This study attempts to explain discounting as a rational phenomenon. Rationality,
according to the rational expectations theory, implies that the relationship between discounting
and actual earnings must be convergent over the long run of time (Muth, 1961). This is because
the use of the rational expectations theory implies that the time series should be integrated over
the long run; and, that the series will remember its past (i.e. hold memory between period
observations) (Hoover, 2003). This is because agents (in this case, hotel managers) are
considered to be rational optimizers who would like their expectations to be unbiased and precise
(Muth, 1961).
In this context, hotel managements’ expectation formation process of room rates would
demonstrate “memory” where the best expectation of today’s room price would be the value of
yesterday’s room rate charged (Jeffrey et al., 2002). However, the time order of stochastic shocks
to the system may induce deviations that display a random structure from the expected
systematic performance of the hotel (i.e. random walks) (Hoover, 2003). The distribution of
these deviations will be near to either -1 or +1 and over time the error correction mechanism will
bring the variables closer to a general equilibrium of 0 (Sandler, 2001, p. 211). The standard
18
empirical measure, therefore, is an examination of the consistency or rationality of market
expectations. This means that variables may drift apart in the short run but cannot diverge over
the long run as the variables should return to unity, or cointegrate to equilibrium under
observation of the rational expectations theory (Hoover, 2003).
The expectation formation process of appropriate room rates that coincide with
anticipated room demand seems to be fundamental to successful hotel management operations
(Pan, 2007). Value of expectation involves how price will affect the firm’s future levels of
occupancy, revenue, and profit. Because the competitive structure of the lodging industry is
mainly induced by the short-term inelasticity of supply, pricing becomes volatile. Consequently,
a hotel needs to form expectations of the prices that it is likely to obtain while focusing on
probable levels of future demand. The incidence of constrained supply compounded with the
perishable nature of the hotel room night product raises the issue of capacity utilization (Finch et
al., 1998; Jeffrey et al., 2002; Schwartz, 1998; Schwartz & Cohen, 2003; van der Rest & Harris,
2008; Wheaton & Rossof, 1998).
This situation provides incentives for hotel managers to reduce current price with the
expectation of higher prices in the future (Choy, 1985; Finch et al., 1998; Hanks et al., 2002;
Schwartz & Cohen, 2004). This managerial activity reduces prices in periods of excess supply
and tends to raise prices in periods of excess demand thereby providing a degree of automatic
price stabilization and market equilibrium (Avinal, 2004).

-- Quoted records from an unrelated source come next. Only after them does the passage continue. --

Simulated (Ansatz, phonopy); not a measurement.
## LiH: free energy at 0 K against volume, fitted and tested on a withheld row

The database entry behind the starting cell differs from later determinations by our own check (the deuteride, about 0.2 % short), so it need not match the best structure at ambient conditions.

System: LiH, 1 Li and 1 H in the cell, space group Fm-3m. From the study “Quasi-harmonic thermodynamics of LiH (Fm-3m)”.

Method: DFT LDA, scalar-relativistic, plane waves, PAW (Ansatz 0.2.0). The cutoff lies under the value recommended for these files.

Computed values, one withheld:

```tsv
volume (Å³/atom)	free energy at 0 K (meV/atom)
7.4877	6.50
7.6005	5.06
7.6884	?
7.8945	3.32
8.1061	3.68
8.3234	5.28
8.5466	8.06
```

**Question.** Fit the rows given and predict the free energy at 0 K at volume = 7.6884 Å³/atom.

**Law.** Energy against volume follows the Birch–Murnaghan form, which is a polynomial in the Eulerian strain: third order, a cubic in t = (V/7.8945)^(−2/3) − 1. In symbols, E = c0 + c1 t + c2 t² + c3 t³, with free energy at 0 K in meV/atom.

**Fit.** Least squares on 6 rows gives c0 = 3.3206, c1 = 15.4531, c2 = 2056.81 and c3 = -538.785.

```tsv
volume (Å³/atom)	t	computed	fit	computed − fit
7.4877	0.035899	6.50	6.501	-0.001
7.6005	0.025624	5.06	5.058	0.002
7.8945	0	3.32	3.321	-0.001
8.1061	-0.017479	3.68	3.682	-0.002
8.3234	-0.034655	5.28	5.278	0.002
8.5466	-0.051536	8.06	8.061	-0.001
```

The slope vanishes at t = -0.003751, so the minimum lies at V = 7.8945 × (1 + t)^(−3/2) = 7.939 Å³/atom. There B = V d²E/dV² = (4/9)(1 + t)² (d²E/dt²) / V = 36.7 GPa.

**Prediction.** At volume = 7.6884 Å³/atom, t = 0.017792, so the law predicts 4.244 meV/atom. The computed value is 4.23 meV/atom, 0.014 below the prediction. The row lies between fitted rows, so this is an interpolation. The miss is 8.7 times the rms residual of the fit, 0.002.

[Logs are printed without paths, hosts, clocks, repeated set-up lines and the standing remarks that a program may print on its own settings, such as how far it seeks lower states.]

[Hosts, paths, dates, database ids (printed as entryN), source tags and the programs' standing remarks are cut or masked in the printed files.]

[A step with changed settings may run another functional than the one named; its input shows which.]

For these reasons, current supply and demand of hotel rooms will depend both on
expected prices and on prices previously projected to prevail in the current market period. A
higher expected future price will raise the current price. A higher expectation of pricing today
based on the expectations of the past will raise the room rate and hence depress demand thereby
19
decreasing the current price of a room night (Corgel, 2004; Croes et al., 2010). The application
of the rational expectations theory may capture this expectation formation process of lodging
managers.
Literature reveals little about the use of the rational expectations theory as applied to
discounting room rates in the lodging industry. The theory describes economic situations in
which the outcome of product sales depends partly upon what managers expect to happen (Muth,
1961) in a market. This theory plays a central role in the determination of hotel business cycles
according to future expectations of room demand and price limitations that are appropriate to
match those demands.
Opposition of discounting as a pricing strategy stems in part from studies that correspond
to a static rather than a dynamic industry, such as that of the lodging industry. Within a dynamic
industry, it is assumed that expected price equals actual price from the previous fiscal period;
that supply is a function of expected price, and that actual price adjusts to demand so as to clear
the market (Carlson, 1968; Corgel, 2004). This formulation generates either convergent or
divergent sequences resulting in the rise and fall of perishable product prices to regain market
equilibrium (Carlson, 1968; Jeffrey et al., 2002). In periods where the relative slopes of demand
and supply are offset, market equilibrium becomes discordant with supply and demand functions
(Nelson, 1975). Such offsets are captured in hotel seasonality levels of occupancy resulting in
price fluctuations of room rates (Corgel, 2004).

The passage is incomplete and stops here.